It is seen that the ultimate beneficiaries under both PMLA 2002 and I&B Code 2016 are the secured Creditors/ Financial Institutions who have filed a claim before the Resolution Professional. This can be noted by referring to Section 31 of the I&B Code which provides for a Resolution plan in CIRP aiming at expediting the insolvency process and to secure maximization of values of assets of Corporate Debtor for distribution to all stakeholders and Section 8 of the PMLA where the Special Court under PMLA may direct the Central Government to restore confiscated part or property to the claimant who has a legitimate interest therein.

The I&B Code offers timelines within which the resolution must be reached. Apart from enforcing punishment, the object of the PMLA is to recover property from wrongdoers and compensate affected parties by confiscating and selling the wrongdoer’s properties. Hence considering the economic interest of beneficiaries, the I&B Code will provide a solution at the earliest both to the Corporate Debtor as well as Creditors. In this aspect NCLT in SREI Infrastructure Finance Limited v. Sterling SEZ and Infrastructure Limited held that compared to the time-bound process of the I&B Code, 2016, criminal proceedings under the PMLA would take a long time, resulting in the erosion of the value of the assets. The I&B Code, 2016 should therefore be given priority, taking into account the economic aspect of the case as well. Furthermore, the Appellant Tribunal for PMLA in Punjab National Bank v. Deputy Director, Directorate of Enforcement, Raipur reiterated the same and stated that the trial of the criminal case brought against the borrowers often takes several years putting creditors at disadvantage. The aim and scheme of the CIRP is to pass the business of the corporate debtor to a bona fide new resolution claimant, the Resolution Plan of which is authorized by the Committee of Creditors. It was decided in the case of M/s. PMT Machines Ltd. vs. Directorate of Enforcement, New Delhi that “The Committee of Creditors/consortium of banks are taking every possible effort to get viable Resolution Plan for the company, however, due to the attachment of the assets the objective of the CIRP is getting delayed.”

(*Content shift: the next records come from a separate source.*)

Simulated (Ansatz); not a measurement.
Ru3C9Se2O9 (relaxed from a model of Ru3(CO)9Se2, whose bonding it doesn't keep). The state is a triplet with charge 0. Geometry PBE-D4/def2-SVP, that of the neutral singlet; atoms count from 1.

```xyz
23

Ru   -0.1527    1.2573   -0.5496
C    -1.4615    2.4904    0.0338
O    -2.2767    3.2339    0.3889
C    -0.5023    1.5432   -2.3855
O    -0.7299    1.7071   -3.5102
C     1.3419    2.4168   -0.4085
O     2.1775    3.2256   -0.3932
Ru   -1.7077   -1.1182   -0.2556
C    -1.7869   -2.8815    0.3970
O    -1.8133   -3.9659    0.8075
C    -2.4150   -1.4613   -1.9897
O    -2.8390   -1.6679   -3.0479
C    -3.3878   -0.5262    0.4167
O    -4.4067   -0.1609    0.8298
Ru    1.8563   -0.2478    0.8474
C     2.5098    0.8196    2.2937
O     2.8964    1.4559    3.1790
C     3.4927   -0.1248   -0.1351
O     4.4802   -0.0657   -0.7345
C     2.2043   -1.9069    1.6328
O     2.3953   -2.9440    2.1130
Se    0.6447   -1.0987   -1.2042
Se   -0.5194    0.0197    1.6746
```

Application under moratorium can be used as an escape route by the offenders

Allowing the overlapping of the I&B Code over the provisions of PMLA would lead to misuse of an application under moratorium as an escape root by the offenders.  The Hon’ble High Court of Delhi, Observed similarly, and claimed that the implementation of the moratorium would result in a situation in which criminals could use the Code as an escape path. In this case, the Hon’ble Court held that a person who committed the crime of money laundering could not use the proceeds of the crime to repay his debts to his creditors. If the same thing is allowed to happen, the properties that do not legitimately belong to him can be used to discharge his civil legal liability, which cannot be allowed. This has further been highlighted in the case of Varrasana Ispat Limited v Deputy Director, Directorate of Enforcement [2019] ibclaw.in 67 NCLAT, where the tribunal analyzing the scope of Section 14 of I&B Code stated in Paragraph 13 that “It will be applicable to the individual which may include the Ex-Directors and shareholders of the ‘corporate debtor’ and they cannot be given protection from the ‘Prevention of Money Laundering Act, 2002’ and such individual cannot take any advantage of section 14.”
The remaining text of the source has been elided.